Sentinel-2A is in the middle of an extensive testing programme to make sure this land-monitoring satellite is fit for launch next spring. As well as being shaken and stressed, engineers have also checked that it will separate from the rocket for its life in orbit.
Sentinel-2A is the next of ESA’s satellites dedicated to Europe’s environmental monitoring Copernicus programme.
It carries a state-of-the art high-resolution multispectral imager with 13 spectral bands which, along with the satellite’s wide swath of 290 km and frequent revisit times, will provide unprecedented views of Earth’s land and vegetation.
To make sure this precious new satellite reaches orbit to deliver vital information for a range of applications that include monitoring plant growth and mapping changes in land cover, it has to be thoroughly tested before it is shipped to French Guiana for launch on a Vega rocket.
Since August, the Sentinel-2A satellite has been at IABG’s testing facilities near Munich in Germany where it has already been put through numerous functional and mechanical checks.
The latest round has focused on ensuring that it can withstand the noise and vibrations of liftoff and the shocks generated by the separation from the rocket.
This involved joining the satellite to a launch adapter and a model of Vega’s upper stage to check that they fit together as they should. The engineers also joined the umbilical connectors as part of this fit check.
In an acoustic chamber, two simultaneous explosions made sure the satellite will be able to withstand the shock when the rocket’s fairing is released shortly after the launch.
As the video above shows, a further test simulated the shock of separation when the satellite is released into orbit.
The Sentinel mission is based on a constellation of two identical satellites that are being developed in parallel. Sentinel-2B, which will be launched on a Rockot from Russia, will join Sentinel-2A in orbit in 2016.
That means a similar separation test was also carried out using a model of the Rockot adapter.
Prior to these important tests, engineers have also carried out a ‘light-tightness test’ to check that no light can enter the cavity holding the multispectral instrument. They also filled the fuel tank with 133 kg of fluid to stress its interfaces as in flight.
The satellite was then placed on a shaker to simulate the worst possible conditions during transportation and launch. In addition, the powerful sound system available in IABG’s acoustic chamber, replicated the very high sound pressure levels that will be experienced by the satellite during liftoff and its journey into orbit.
Paolo Laberinti, ESA’s Sentinel-2A Assembly, Integration and Test Manager, commented, “All these stringent tests have, so far, run very smoothly.
“Thanks to Airbus Defence and Space and IABG’s expertise, we can look forward confidently to the next phase of activities that will take us to the end of the year.
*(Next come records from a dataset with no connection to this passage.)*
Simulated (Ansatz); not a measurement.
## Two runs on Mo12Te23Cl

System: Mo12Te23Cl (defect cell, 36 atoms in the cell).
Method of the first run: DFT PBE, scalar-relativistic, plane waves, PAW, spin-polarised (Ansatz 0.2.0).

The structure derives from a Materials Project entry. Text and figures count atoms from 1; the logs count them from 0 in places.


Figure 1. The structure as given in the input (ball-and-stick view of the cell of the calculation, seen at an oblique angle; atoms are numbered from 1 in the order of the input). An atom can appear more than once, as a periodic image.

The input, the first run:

“The next round will include the full deployment of the solar panels, a check on the satellite’s alignment and the removal of the accelerometers prior to transferring the satellite to a thermal vacuum chamber where it will be exposed to harsh conditions that simulate the environment of space.”
The final Qualification and Acceptance Review will be held in March, before ESA gives permission to ship the satellite to French Guiana for launch.